Half-Precision Support¶
This page documents which kornia modules support half-precision floating-point dtypes
(torch.float16 and torch.bfloat16) and what limitations to expect.
Module |
float16 |
bfloat16 |
Notes |
|---|---|---|---|
|
⚠️ Partial |
⚠️ Partial |
Most color space conversions work for both half-precision dtypes. FFT-based operations may fail on CUDA. |
|
⚠️ Partial |
⚠️ Partial |
Basic convolution-based filters (Gaussian, Sobel, Median, Box) work
for both dtypes. FFT-based operations ( |
|
⚠️ Partial |
⚠️ Partial |
Histogram equalization, CLAHE, gamma correction, and ZCA whitening work
for both dtypes. ZCA linalg ops go through |
|
✅ Yes |
✅ Yes |
Uses only convolution and pooling; no dtype restrictions. |
|
⚠️ Partial |
⚠️ Partial |
Both dtypes are accepted by |
|
⚠️ Partial |
⚠️ Partial |
Affine, homography, resize, and warp operations use |
|
⚠️ Partial |
⚠️ Partial |
Pinhole camera model and most projection ops work for both dtypes.
|
|
❌ No |
❌ No |
|
|
⚠️ Partial |
⚠️ Partial |
SVD and solve operations use |
|
⚠️ Partial |
⚠️ Partial |
Uses |
|
⚠️ Partial |
⚠️ Partial |
Most rotation/translation operations (SO2, SO3, SE2, SE3) work for both dtypes via cast helpers. A few code paths may still fail. |
|
⚠️ Partial |
⚠️ Partial |
RANSAC-based solvers use |
|
⚠️ Partial |
⚠️ Partial |
Soft-argmax and weighted softmax work for both dtypes. Precision-sensitive ops may produce inaccurate results. |
|
⚠️ Partial |
⚠️ Partial |
Photometric losses (SSIM, PSNR, MS-SSIM) work for both dtypes. Losses based on linalg operations (Hausdorff, etc.) may not. |
|
⚠️ Partial |
⚠️ Partial |
Local feature detectors and descriptors (SIFT, HardNet, DISK, DeDoDe)
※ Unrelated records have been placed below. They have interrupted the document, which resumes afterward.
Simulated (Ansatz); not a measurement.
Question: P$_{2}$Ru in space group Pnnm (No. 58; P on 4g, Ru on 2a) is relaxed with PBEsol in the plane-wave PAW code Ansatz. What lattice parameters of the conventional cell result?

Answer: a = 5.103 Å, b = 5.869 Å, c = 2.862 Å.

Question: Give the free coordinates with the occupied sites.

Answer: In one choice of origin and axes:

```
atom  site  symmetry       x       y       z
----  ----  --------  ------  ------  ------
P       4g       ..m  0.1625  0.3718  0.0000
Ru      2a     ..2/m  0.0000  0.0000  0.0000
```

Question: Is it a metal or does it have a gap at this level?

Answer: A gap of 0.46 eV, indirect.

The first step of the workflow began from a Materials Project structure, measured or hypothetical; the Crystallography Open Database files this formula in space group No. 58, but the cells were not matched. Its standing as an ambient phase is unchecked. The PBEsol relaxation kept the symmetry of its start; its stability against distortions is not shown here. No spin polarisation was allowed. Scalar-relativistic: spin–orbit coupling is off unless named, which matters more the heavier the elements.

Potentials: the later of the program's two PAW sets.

work for inference. Feature matching uses a manual |
|
⚠️ Partial |
⚠️ Partial |
Simple pixel-level metrics work for both dtypes. Metrics involving linalg operations may not. |
|
⚠️ Partial |
⚠️ Partial |
Conv-based models work for both dtypes. Attention-based models (e.g. VLMs, ViTs) may have internal dtype mismatches. |
Legend¶
✅ Yes — Works correctly; results are accurate at the given precision.
⚠️ Partial — Some operations work; others fail at runtime or produce inaccurate results due to limited numerical range/precision.
❌ No — Not supported; raises a
RuntimeErrororTypeErrorat runtime (explicit dtype check in the implementation).
Test Results¶
Measured on commit 6131e98 (2026-03-21), full test suite (no --runslow).
Pass% = passed ÷ (passed + failed); skipped and xfailed tests are excluded.
Run |
Passed |
Failed |
Skipped |
Pass% |
|---|---|---|---|---|
CPU float32 (baseline) |
7647 |
3 |
3269 |
99.9% |
CUDA float32 (baseline) |
7634 |
3 |
3280 |
99.9% |
CPU float16 |
6866 |
747 |
3306 |
90.1% |
CPU bfloat16 |
6838 |
812 |
3269 |
89.3% |
CUDA float16 (KORNIA_TEST_IN_SUBPROCESS=1) |
6727 |
643 |
3556 |
91.3% |
CUDA bfloat16 (KORNIA_TEST_IN_SUBPROCESS=1) |
6695 |
713 |
3518 |
90.4% |
Note
CUDA half-precision tests are measured using KORNIA_TEST_IN_SUBPROCESS=1
which bypasses the skip_half_precision_on_cuda fixture. Each test then
runs in the same process but with the cuda_device_assert_guard fixture
synchronising CUDA before and after each test. For full isolation the current
implementation uses subprocess.run for true process isolation; a fresh
--isolate-half-precision flag spawns each test in a fresh subprocess.run
process with no shared CUDA state.
Test Suite Behaviour¶
Half-precision tests live in the same directories and files as their
float32/float64 counterparts. They are run as separate, isolated pytest
invocations rather than being mixed into a combined --dtype=all run.
This prevents a CUDA device-side assert in a half-precision test from
corrupting the CUDA context and causing unrelated float32 tests to fail.
# Standard precision — default CI
pixi run test tests/ --dtype=float32,float64
# Half-precision — run in isolation, per directory
pytest tests/color/ --dtype=float16,bfloat16
pytest tests/geometry/ --dtype=float16,bfloat16 --device=cuda
Two autouse fixtures in the root conftest.py enforce safe behaviour:
``skip_half_precision_on_cuda`` — skips float16/bfloat16 tests on CUDA in combined runs so no half-precision kernel is ever launched (and therefore no device-side assert can fire).
``cuda_device_assert_guard`` — synchronises CUDA before and after each CUDA test to catch async device-side assert errors in the test that caused them, not in the next one. If the context is already corrupted, the test is skipped rather than allowed to fail spuriously.
With --isolate-half-precision, each float16/bfloat16 CUDA test is
intercepted by a custom pytest_runtest_protocol hook and executed in a
completely fresh Python process via subprocess.run. There is no shared
CUDA context between tests, so a device-side assert in one test cannot affect
any other.
See TESTING.md in the repository root for a full description of the
contamination mechanism and fixture implementation.